Nissan Ineligible for Wage Hike-Related Preferential Tax Treatment for at Least 1 Year; Ineligibility Follows Violation of Subcontract Law

Yomiuri Shimbun file photo
Nissan Motor Co. Global Headquarters in Yokohama

Nissan Motor Co. has lost its right to use the wage-related preferential tax system for at least a year. The system offers reduced corporate tax to companies that raise their employees’ wages. The company’s ineligibility to use the system follows its unilateral reduction of payments owed to subcontractors in violation of the Subcontract Law.

Until now, Nissan had benefitted from the tax system, meaning that the impact of the company’s violation of the law may reach its profitability.

The preferential tax system, which started in fiscal 2013, has been expanded by the administration led by Prime Minister Fumio Kishida to encourage wage hikes.

Under the system as of fiscal 2024, large companies are eligible for a tax exemption equivalent to 35% maximum of the increase to their total payroll due to wage hikes.

To use the system, large companies like Nissan must publish on their website their management policy regarding returning profits to employees as well as policies related to their business partners.

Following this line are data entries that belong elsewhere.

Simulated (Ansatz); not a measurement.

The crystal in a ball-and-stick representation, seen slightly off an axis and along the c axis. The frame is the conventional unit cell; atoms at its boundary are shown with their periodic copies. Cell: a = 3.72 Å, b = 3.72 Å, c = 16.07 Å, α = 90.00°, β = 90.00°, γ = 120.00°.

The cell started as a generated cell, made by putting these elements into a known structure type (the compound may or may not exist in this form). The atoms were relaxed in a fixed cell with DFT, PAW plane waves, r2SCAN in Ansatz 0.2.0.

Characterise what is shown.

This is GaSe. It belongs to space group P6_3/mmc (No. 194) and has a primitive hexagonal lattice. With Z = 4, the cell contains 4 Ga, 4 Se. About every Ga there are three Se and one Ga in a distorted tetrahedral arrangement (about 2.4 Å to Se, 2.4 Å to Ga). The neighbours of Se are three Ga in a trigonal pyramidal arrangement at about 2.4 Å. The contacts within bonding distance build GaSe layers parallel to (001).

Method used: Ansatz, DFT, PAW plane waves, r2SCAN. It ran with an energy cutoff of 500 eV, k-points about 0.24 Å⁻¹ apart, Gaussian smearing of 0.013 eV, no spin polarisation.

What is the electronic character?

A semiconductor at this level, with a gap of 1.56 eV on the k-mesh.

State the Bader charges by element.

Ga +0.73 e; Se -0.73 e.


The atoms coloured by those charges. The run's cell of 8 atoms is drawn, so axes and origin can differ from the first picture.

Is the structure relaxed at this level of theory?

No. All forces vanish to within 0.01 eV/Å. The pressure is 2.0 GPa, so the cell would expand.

On top of that, they must make a public “Declaration of Partnership Building” — a promise not to engage in unreasonable price negotiations with trade partners — via a dedicated website which the government and other organizations created. As of Friday, about 44,000 companies, including Toyota Motor Corp., are listed on the website.

The Economy, Trade and Industry Ministry delisted Nissan from the website after the Fair Trade Commission issued a recommendation to the company over its violation of the Subcontract Law in March.

Delisted companies cannot be relisted at least for one year, making Nissan ineligible to utilize the preferential tax system for that period.

Nissan decided to increase wages by 3.4% during the annual spring wage negotiations in 2023 and responded to the labor union with a wage hike as high as 5% during this year’s negotiations.

If Nissan had not violated the law, the automaker could have received a tax break through the system on its fiscal 2023 corporate tax payments as well.

For large companies, that tax reduction can amount to as much as several billion yen or more a year.

Nissan has refunded approximately \3 billion in total to 36 subcontractors that the Fair Trade Commission recognized as having been impacted by Nissan’s violation of the law.